If you’re comfortable with Mint and don’t see a reason to switch, I don’t see anything wrong with staying with Mint. If you do want to try new distros, just use a VM.
Well if you are doing work on you computer you find rewarding and it functions I would quit while you are ahead. Getting into distro hopping and caring about Linux internals is a bit like being a car enthusiast. You can either have a car to drive it or have a car that you fart around all the time tweaking bits, replacing it, breaking it, developing strong opionons about things almost no one cares about.
So to you want to be a driver or an enthusiast? By using Linux at all you can essentially consider yourself part of the “car club”, but there is a whole heck of a lot else to learn.
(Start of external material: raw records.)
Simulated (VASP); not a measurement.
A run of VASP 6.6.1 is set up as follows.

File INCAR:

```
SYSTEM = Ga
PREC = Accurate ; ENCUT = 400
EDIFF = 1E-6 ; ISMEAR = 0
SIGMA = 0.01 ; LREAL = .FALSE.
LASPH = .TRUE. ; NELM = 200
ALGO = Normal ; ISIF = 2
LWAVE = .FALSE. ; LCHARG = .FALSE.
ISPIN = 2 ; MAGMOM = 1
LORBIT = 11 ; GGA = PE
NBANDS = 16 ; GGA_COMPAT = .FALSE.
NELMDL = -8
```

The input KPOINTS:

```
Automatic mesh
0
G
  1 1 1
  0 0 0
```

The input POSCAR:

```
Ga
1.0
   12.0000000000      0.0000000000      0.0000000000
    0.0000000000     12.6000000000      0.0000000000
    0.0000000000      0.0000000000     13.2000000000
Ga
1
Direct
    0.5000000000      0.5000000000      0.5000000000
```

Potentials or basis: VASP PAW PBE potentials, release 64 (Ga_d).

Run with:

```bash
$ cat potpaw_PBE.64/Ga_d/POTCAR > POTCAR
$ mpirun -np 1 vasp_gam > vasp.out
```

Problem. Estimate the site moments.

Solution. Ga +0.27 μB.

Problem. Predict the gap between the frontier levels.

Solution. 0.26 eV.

When I started using Linux I distro hopped a few times before finding mint, now I have been stuck on mint for a few years, but I still dream of hopping again.
When I was hopping I was in high school, so I had time, now I got to work and hopping takes too much time and effort to set everything up again. If I had a second pc or a laptop I would do it.
now I got to work and hopping takes too much time and effort to set everything up again.
This is the same reason I haven’t switched to Linux again even though I want to. Limited free time.
I also switched to playing games on a console for the same reason. I don’t have to worry about system specs or driver issues or anything like that… I can just launch the game and play it.
EndeavourOS is an arch-based distro that “just works”. I put it on a new machine recently, and the installer manages to let you pick a desktop environment, and still manages to be user friendly.
Not really a “braking my linux setup”, but still fun as hell! Back in university, a friend of mine got a new notebook at a time… we spent the night at the university hacking and they wanted to set the notebook up in the evening. They got to the point where they had to setup luks via the cryptsetup CLI. But they got stuck, it just wouldn’t work. They tried for HOURS to debug why cryptsetup didn’t let them setup LUKS on the drive.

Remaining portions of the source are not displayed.